Born 6 May 1947, New York, New York

Daughter of George and Betty Warren Craven; married Alan J.Nussbaum, 1969 (divorced); children: Rachel

Philosophy and Classics Professor Martha Craven Nussbaum attended Wellesley College from 1964 to 1966 and received a B.A. from New York University in 1969. She earned an M.A. from Harvard University in 1971 and a Ph.D. in classical philology from Harvard in 1975. Nussbaum was an assistant and later associate professor of philosophy and classics at Harvard from 1975 to 1983. She then returned to Wellesley as a visiting associate professor of philosophy and classics from 1983 to 1984 before accepting a faculty position at Brown University, where she taught from 1985 to 1995. Nussbaum left Brown in 1995 and served as Weidenfeld Visiting Professor at Oxford University in the spring of 1996. She then moved to Chicago and is currently the Ernst Freund Professor of Law and Ethics at the University of Chicago Law and Divinity Schools.
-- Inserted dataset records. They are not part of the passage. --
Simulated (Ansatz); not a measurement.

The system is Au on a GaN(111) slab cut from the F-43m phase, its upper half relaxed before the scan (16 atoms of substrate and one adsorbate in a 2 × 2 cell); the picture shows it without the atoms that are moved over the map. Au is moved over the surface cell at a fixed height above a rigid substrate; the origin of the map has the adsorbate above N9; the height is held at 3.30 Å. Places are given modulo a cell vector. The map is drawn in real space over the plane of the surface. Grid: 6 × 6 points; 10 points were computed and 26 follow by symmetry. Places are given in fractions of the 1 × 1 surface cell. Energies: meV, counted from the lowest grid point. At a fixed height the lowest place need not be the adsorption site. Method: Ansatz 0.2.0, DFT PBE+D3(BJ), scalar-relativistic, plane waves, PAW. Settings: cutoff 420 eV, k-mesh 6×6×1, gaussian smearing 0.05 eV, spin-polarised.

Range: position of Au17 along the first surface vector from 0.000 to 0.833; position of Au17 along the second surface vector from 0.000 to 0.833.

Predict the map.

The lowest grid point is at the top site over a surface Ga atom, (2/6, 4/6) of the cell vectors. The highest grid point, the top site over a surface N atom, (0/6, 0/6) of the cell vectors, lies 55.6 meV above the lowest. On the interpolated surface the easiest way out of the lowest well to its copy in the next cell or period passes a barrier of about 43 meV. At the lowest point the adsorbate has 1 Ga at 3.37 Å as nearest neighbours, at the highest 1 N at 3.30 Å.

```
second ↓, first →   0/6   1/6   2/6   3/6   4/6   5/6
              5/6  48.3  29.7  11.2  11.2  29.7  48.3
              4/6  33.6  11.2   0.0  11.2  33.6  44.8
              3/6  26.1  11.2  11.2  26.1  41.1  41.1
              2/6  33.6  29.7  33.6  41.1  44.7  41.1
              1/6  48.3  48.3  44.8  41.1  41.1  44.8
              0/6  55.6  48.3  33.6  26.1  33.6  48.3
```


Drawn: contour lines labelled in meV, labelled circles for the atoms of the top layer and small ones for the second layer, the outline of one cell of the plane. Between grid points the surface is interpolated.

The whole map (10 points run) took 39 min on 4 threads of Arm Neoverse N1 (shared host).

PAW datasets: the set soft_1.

In Poetic Justice: Literary Imagination and Public Life (1996), Nussbaum surveys classic works of literature like Charles Dickens' Hard Times and Richard Wright's Native Son to explain how literature can make readers better people. She reveals the ways in which literature provides a view of the thoughts and emotions of others and shows the worth of people that are often marginalized by society. Learning from literature requires what Nussbaum calls "literary imagination," which she describes by saying "I defend literary imagination precisely because it seems to me an essential ingredient of an ethical stance that asks us to concern ourselves with the good of other people whose lives are distant from our own."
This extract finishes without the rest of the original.